Unexpected increase in computation time when data size increases

I have a hierarchical (nested multilevel) logistic model which I started running with glmer in lme4. glmer gave warnings about singular fit, which I understand can happen when the mode is at the boundary (zero), and which a bayesian fit would not have a problem with since the median and the mean would not be exactly at the boundary. I went to brms and from there found bambi/pymc, which is EXACTLY what I have desired for years now. I have a jaxlib with cuda support, everything seems to just work.

The problem is that the time per iteration increases so fast when data is increased so I suspect that there is something wrong. As I am very new to bayesian modelling, it can of course be my understanding that is wrong, but here is my take on it.

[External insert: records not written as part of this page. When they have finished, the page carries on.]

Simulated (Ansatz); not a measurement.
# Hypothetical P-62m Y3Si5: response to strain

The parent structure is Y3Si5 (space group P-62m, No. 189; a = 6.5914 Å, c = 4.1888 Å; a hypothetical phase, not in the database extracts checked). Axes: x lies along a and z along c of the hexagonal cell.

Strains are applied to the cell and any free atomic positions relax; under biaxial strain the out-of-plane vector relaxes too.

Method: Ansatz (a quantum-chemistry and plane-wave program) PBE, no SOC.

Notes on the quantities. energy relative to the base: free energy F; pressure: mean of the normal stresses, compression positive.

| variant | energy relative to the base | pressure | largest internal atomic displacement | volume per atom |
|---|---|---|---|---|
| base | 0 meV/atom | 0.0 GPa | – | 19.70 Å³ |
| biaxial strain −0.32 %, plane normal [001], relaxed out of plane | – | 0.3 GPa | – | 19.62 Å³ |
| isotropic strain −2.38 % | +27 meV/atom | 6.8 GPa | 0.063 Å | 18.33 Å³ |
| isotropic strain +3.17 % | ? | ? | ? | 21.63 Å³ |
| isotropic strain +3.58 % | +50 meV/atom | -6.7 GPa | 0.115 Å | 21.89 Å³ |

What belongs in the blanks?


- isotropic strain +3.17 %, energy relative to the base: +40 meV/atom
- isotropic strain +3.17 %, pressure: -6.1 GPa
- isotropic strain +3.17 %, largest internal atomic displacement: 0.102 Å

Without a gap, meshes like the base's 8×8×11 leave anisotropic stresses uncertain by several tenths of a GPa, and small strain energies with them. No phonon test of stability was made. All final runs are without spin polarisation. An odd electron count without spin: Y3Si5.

The model is a random slope model with random slopes at three levels. The lowest level has very many elements (not sure exactly how many, but in the magnitude of 30.000). But since it is a nested model, there should not be a need to create a matrix with 30.000 by 30.000 elements, so I am pretty sure the complexity of the model should not increase exponentially as data increases.

The model formula is the following

model_hierarchical = bmb.Model("p(deprived, size) ~ 1 + year +
  (1 | year.as.factor) + (year | superClusterID) +
  (year | country) + (year | m49.region)", df, 
  family="binomial")

And to fit the model I use this line:

idata_hierarchical = model_hierarchical.fit(
  random_seed=random_seed, tune=2000, draws=2000,
  target_accept=0.95, method = "nuts_numpyro",
  chain_method="vectorized")

year.as.factor is character.
year is numeric.
superClusterID is the lowest level grouping factor with ~ 30.000 different values.
country is the middle level grouping factor with ~ 90 different values.
m49.region is the highest level grouping factor with 7 different values.

The data set has about 60.000 rows (each superClusterID has at least two measurements, ie. two rows in df).

In lme4 you do not have to explictly state the nestedness, ie. that only some of the superClusterIDs share the same country and should be pooled accordingly, (g)lmer() finds out that structure by itself. Do I have to tell bambi about the nested structure?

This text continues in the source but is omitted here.